The result: your monitoring shows 450MB, kernel thinks it's at 512MB, OOM killer fires.

You can see this in action. Check your THP status:

cat /sys/kernel/mm/transparent_hugepage/enabled
# [always] madvise never

And watch what happens when you trigger THP allocations in a container:

# In one terminal, watch cgroup memory
while true; do 
    cat /sys/fs/cgroup/memory.max 2>/dev/null || cat /sys/fs/cgroup/memory.current
    sleep 0.1
done

# In another, run a workload that triggers THP
docker run --rm -m 512m --memory-swappiness=0 \
    progrium/stress-ng --hugepages 100

What you'll see: the kernel memory counter jumps in ways that don't match what your application reports.

The fix if you're running latency-sensitive workloads or containers with tight memory constraints: disable THP inside the container namespace.

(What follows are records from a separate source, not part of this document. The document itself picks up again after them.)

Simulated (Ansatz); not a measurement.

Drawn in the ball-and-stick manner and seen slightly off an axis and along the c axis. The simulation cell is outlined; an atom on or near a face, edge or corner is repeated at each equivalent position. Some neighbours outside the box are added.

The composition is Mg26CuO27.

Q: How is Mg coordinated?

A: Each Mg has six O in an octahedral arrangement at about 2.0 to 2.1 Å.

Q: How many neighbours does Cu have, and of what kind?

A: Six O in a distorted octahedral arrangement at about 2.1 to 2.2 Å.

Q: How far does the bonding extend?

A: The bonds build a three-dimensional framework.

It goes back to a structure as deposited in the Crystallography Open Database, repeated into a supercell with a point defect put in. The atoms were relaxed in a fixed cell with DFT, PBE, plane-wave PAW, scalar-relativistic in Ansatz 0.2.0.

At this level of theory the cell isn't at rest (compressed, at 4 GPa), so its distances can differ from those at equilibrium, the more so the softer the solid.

# Inside your container or via systemd
echo never > /sys/kernel/mm/transparent_hugepage/enabled
echo never > /sys/kernel/mm/transparent_hugepage/shmem_enabled

This costs you some performance. But for database workloads and other memory-sensitive services, it's often worth it for the predictability.

cgroup v2: The Silent Architecture Change

If you're running on a modern Linux distribution (Ubuntu 22.04+, RHEL 9+, any recent Kubernetes), you're probably using cgroup v2. And if your mental model is still based on cgroup v1, you're probably wrong about how things work.

In cgroup v1, each controller (memory, cpu, io) was a separate hierarchy. You could have different processes in different cgroups for different controllers. This was flexible but led to weird edge cases.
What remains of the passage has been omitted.